Bright Simons, the founder of mPedigree, a tech platform, and prominent commentator on Ghanaian tech and fintech policies, told Quartz “there is a tussle over valuable data-driven economic opportunities between the two (personal identification) contractors” in Ghana.

Why was the Ghana card introduced? 

“By syncing banking and mobile money platforms into the country’s biometric personal identification document, the reserve bank of Ghana is essentially seeking to ensure that all activities can be verified by the National Identification Authority systems.” This is according to Murega Mungai, the head of trading desk at AZA Finance, a provider of forex and treasury services in Africa.

According to Ato Ulzen-Appiah, a digital influencer in Accra, “the biggest challenge is that the pace of getting the majority of Ghanaians registered for the Ghana card is slow.”

Other experts however, see this as the onset of commercialization of personal private data in Ghana by the country’s two personal and communications identity system authorities, the National Identity Authority and the National Communications Authority.

Simons says “models keep being devised to delegitimize all other identity cards and to force the consolidation of not just personal identifiable data but also data on as broad a range of personal transactions as possible into databases controlled by one of these two.”

Monetary authorities in Ghana say integration of banking, telecom, and mobile money into the Ghana Card will make transaction tracking seamless. This comes as cases of fraud involving mobile money platforms are on the increase in Ghana, with statistics from the cybercrime unit of the Ghana Police Service showing over 300 reported cases in 2019.
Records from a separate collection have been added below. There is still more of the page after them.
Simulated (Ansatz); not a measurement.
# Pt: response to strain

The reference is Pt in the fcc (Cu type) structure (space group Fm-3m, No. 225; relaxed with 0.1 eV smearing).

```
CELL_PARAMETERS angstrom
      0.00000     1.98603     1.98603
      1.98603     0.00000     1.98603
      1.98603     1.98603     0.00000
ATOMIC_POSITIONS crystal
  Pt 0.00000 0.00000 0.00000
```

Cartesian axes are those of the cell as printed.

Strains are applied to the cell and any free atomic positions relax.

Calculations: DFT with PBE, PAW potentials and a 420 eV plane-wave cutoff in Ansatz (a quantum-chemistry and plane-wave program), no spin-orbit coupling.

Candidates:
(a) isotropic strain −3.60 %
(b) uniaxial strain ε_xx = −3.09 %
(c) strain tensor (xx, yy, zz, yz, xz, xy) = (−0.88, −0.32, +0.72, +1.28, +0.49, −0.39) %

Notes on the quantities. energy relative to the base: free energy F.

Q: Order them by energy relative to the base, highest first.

But for Prince Senyo, associate professor for fintech and information systems at Southampton Business School, “focus should be on the use of emerging technologies like artificial intelligence and machine learning (pdf) to develop algorithms that can automatically detect, flag, and temporarily block potential fraudulent transactions” for further investigation by authorities.

Requesting for ID cards before withdrawals “will not solve mobile money fraud,” he said in a recent blog post. “Fraudsters can easily use fake IDs for transactions.”

Adoption of mobile money in Ghana is on the rise

Usage and adoption of mobile money platforms, which Ghanaian President Nana Akufo Addo intends to tax at a rate of 1.75% starting next month, has been soaring. The value of mobile money based transactions will have jumped from $20 billion in 2016 to $99 billion by the end of 2022, according to the country’s Finance Ministry.

The Ghana communications and digitalization minister, Ursula Owusu-Ekuful, says that “the prevalence of fake IDs led to unscrupulous individuals procuring hundreds” of SIM Cards and that this was leading to cases of fraud.

In support of the Ghana Card integration, the Bank of Ghana said the biometric identity card will enhance Know Your Customer (KYC) modalities in the financial sector.

“The National Identification Authority verification transaction platform will be integrated into the Bank of Ghana’s financial monitoring platform,” Sandra Thompson, secretary for the Bank of Ghana said in the notice dated Jan. 19 (pdf). This is being done to ensure that all financial transactions performed within the ecosystem are linked to one identity.

There have been some glitches though, with Ghanaians encountering challenges and delays when registering for the Ghana Card and when registering mobile sim cards with the new identification document.